New Spady Museum Exhibit Explores ‘Sanfoka’ Concept Of Looking Back To Move Forward


Staff report

A new exhibit on display at Delray Beach’s Spady Museum challenges viewers to practice Sankofa.

The word is from the Twi language of Ghana and it translates into “go back and get it.”

The concept is about looking back with discernment in order to move forward with knowledge.

Sanfoka also refers to the Asante Adinkra symbol represented either with a stylized heart shape or by a bird with its head turned backwards, while its feet face forward, carrying a precious egg in its mouth.

On display until Aug. 17, “Sankofa: For The Record,” depicts history re-written, re-interpreted and re-examined with dramatic artwork, illustrations and words from local contributors.

The art challenges viewers to review “the record” of historical interpretations of race for accuracy and authenticity. The exhibit poses questions about how history and its retellings could be skewed through the lens of race instead of fact.

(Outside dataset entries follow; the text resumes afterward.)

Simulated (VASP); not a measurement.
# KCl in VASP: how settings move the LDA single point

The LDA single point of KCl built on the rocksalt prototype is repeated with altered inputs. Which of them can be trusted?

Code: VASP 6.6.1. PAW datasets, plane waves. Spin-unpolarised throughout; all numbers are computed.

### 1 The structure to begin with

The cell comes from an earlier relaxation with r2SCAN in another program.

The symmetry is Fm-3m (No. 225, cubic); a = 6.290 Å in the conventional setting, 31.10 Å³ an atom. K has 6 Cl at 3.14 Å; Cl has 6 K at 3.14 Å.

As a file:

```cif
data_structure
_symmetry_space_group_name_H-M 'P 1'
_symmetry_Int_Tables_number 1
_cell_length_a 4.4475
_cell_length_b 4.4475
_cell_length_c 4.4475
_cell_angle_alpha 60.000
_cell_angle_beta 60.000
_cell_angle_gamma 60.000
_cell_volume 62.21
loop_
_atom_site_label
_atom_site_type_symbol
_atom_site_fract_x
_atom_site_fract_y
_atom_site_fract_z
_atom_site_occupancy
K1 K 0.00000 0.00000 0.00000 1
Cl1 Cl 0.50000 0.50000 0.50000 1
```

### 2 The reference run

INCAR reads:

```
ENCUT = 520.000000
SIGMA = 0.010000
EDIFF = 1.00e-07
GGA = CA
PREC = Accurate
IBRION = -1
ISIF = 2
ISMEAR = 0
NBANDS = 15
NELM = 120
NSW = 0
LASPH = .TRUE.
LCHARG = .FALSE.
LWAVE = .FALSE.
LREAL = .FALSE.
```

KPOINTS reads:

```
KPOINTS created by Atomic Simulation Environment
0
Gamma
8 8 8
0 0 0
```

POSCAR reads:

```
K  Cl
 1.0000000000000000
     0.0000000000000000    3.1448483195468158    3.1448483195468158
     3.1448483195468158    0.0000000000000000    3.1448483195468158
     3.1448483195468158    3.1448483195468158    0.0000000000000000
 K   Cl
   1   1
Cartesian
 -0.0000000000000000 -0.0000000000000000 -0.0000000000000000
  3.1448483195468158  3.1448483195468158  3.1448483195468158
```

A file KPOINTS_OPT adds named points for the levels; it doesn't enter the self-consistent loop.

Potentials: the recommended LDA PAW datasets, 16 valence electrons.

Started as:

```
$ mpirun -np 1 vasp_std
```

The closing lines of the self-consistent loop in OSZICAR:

Show co-curator Khaulah Naima Nuruddin said the exhibit is all about knowledge. It is about looking into what we know and what we have been taught. It is about comparing the education we receive from what we learn in the world, she said.

“In a world saturated with media, whose sole purpose is stimulating attention for the moment, it’s easy to forget that things can be made to specifically exist in connection with the past and the future. Things can be made for the record,” she said. “For the artists whose work is presented here, ‘the record’ is intimately tied to Sankofa, the Akan principle of looking to the past and taking what’s useful to move forward. Across a variety of media and pulling from experiences both deeply personal and widely shared, the work in this exhibition considers how we are shaped by the past to see, understand, and express ourselves.”

In addition to work by Nuruddin, other contributions to the show were made by co-curator Allison Bolah and artists Shiobann Amisial, Katiana Jarbath, Kandy G. Lopez and Carol-Anne McFarlane.

Examples of the texts that are examined in the artwork include acknowledging historical truths, such as the case of AP World History: Modern. In the summer of 2018, the College Board, the non-profit organization behind the SAT, made changes to its Advanced Placement (AP) World History course that cut approximately 9,000 years of human history from that curriculum.

Renamed AP World History: Modern for the 2019-2020 school year, the course will begin in 1200 CE, a span of time dominated by the West’s global imperial, colonial, and capitalist projects. Critics of the course, including students and teachers, assert that such a curriculum places the West, its imperatives and its achievements, at the center of students’ interaction with human history and marginalizes all other world cultures.